Too little too late
I found out about two weeks ago that my husband is cheating on me and it’s been going on for over two years. The problem is that I told him that I want to end the marriage. He said no, he’s not letting me go. Well, that’s too bad for him, because I’ve already retained a lawyer and I’m working on my finances so I can leave with my daughter.
He doesn’t know that I have a lawyer and I’m looking for a place. He’s trying to be attentive and sweet, but it is too little too late. We have been married for seven years and he has cheated for 6 1/2 of those seven years and I am done. We tried counseling and church, but nothing changed. How can I get it in his head that we should just part ways and deal with a fair custody schedule for our 4-year-old daughter?
Dear it’s Over,
Well you are very serious and not playing around! That’s the thing, when one party checks out mentally from a relationship there tends to be no turning back!
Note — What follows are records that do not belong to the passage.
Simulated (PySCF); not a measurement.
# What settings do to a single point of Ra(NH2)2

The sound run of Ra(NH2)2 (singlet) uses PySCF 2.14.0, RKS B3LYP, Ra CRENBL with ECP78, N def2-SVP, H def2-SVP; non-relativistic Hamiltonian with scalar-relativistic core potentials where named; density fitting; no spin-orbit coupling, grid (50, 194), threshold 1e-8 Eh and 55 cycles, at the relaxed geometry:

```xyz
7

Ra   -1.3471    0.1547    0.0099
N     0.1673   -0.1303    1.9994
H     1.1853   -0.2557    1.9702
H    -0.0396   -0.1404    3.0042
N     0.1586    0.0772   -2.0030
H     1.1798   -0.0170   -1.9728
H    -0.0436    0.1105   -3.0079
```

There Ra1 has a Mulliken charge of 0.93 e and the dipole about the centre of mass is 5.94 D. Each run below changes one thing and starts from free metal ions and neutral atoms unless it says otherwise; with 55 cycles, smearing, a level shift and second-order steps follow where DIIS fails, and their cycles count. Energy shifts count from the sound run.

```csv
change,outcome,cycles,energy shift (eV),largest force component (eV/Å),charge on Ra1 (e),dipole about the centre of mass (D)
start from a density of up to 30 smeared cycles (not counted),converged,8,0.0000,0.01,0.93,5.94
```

I am not here to convince you to try to work it out with your husband. I think you have assessed your marriage and you have had enough of this very poor behaviour. So I am going to advocate for your daughter; hopefully her father is involved in her day-to-day well-being and would want to keep his relationship going with her. So please be open in making this transition as smooth as possible.
So be firm, be as respectful as you can be, and most importantly, please be fair and open regarding the shared custody of your daughter.
I am sorry that you have had to experience this level of consistent infidelity, but I’m proud of you for saying, “enough is enough”. I wish you the very best going forward in your new life.